"I do not believe James Files' story. I think his story is full of holes." I was leery of Files also but now that I see proof of a shot from the grassy knoll, whether it was him or someone else it proves it was a conspiracy. I think the shooter on the grassy knoll was there as insurance in case the shooter in the 6th didn’t finish him off.
"I just do not see any indication that Hickey thought he had shot Kennedy. Hickey's post-assassination behavior is consistent with that of a man who was upset at being falsely accused of having accidentally shot JFK."Why did he act the way he did when Bonar Menninger approached him. Why didn’t he sit down with him and explain what happened. No, too many people said that they thought he fired the gun. And why the cover up.

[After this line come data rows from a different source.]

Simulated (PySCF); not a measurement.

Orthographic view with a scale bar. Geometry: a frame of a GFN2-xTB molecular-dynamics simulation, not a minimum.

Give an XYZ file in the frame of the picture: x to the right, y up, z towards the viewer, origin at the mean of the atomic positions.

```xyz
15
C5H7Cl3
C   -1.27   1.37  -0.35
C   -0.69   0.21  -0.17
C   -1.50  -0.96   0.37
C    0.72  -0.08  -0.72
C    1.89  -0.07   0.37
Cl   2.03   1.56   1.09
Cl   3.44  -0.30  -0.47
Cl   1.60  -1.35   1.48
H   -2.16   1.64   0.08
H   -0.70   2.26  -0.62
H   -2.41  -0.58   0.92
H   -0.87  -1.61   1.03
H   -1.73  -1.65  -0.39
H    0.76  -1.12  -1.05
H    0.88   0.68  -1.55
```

"The gun smoke was seen near the fence on the grassy knoll, and there was a rail yard with rail cars that would have blocked much of the wind."A lot of people saw the smoke on the grassy knoll but the wind direction was such that it was blowing in line with the motorcade and the shot from the grassy knoll was almost perpendicular to the motorcade so I see no way of that smoke reaching the motorcade.
"Nobody in the car, including the two Kennedy loyalists--Dave Powers and Ken O'Donnell--heard or saw Hickey fire his rifle. Power and O'Donnell later said the shots came from the grassy knoll. Federal agents pressured them into changing their original statements, but later they revealed that they still believed the shots came from the grassy knoll".At the time of the head shot Dave Powers was just about at the limo and had he been there a second or two sooner he would have taken the hit. Ken O’Donnell was looking to the right at the time so he wouldn’t have seen it.
"But the fragment trail seen on the skull x-rays indicates that the shot came from the front. Even if one wants to assume the fragment trail goes from back to front, there is no entry wound in the cowlick on the x-rays, which rules out Hickey's rifle. Even Donahue acknowledged that the EOP entry site--the one described in the autopsy report--was too low to line up with the sixth-floor window or with Hickey's rifle.
A shot did come from the front and I believe from the back also. During the autopsy they measured a 6mm dia hole in the back of his head very well could include Hickeys rifle."“”According to the JFK autopsy report:
"Situated in the posterior scalp approximately 2.5 cm. laterally to the right and slightly above the external occipital protuberance is a lacerated wound measuring 15 x 6 mm. In the underlying bone is a corresponding wound through the skull which exhibits beveling of the margins of the bone when viewed from the inner aspect of the skull."
This was reported as the 'entry wound' of the fatal head-shot bullet.””
So you have two entry wounds and if I recall correctly, there was a “spray” from the back and from the front. And you said yourself “Even Donahue acknowledged that the EOP entry site--the one described in the autopsy report--was too low to line up with the sixth-floor window or with Hickey's rifle.” Implying the shot was from the rear. So two head shots probably at exactly the same time.
"Other problems with the Hickey scenario are (1) that dozens of witnesses reported that the large head wound was in the right-rear part of the head, not the right-parietal area" If I could figure out how to up load a picture or two they would show that the large wound was in the side of the head, forward of the ear.
So I have to conclude that JFK was hit twice in the head one from the grassy knoll and one from behind. There was a gun behind in the hand of Hickey that witnesses thought he had fired and many witnesses that smelled gun smoke. Had someone in Hickey’s position in the motorcade fired a weapon, with the wind direction, the people behind him would have smelled gun smoke, and many did.
There has never been any mention of another gun of a caliber smaller than 6.5mm, Hickey was the only one holding one.
Jean Hill – Saw JFK grab his chest and fall forward and she thinks she saw men in plain clothes shooting back. Agent Winston rides in the front of JFK in the lead car. He noticed Agent Hickey standing up in the follow up car, “I first thought that he had fired it”. Eight other witnesses saw Hickey with the gun, many of them saw him standing up and them fall back down.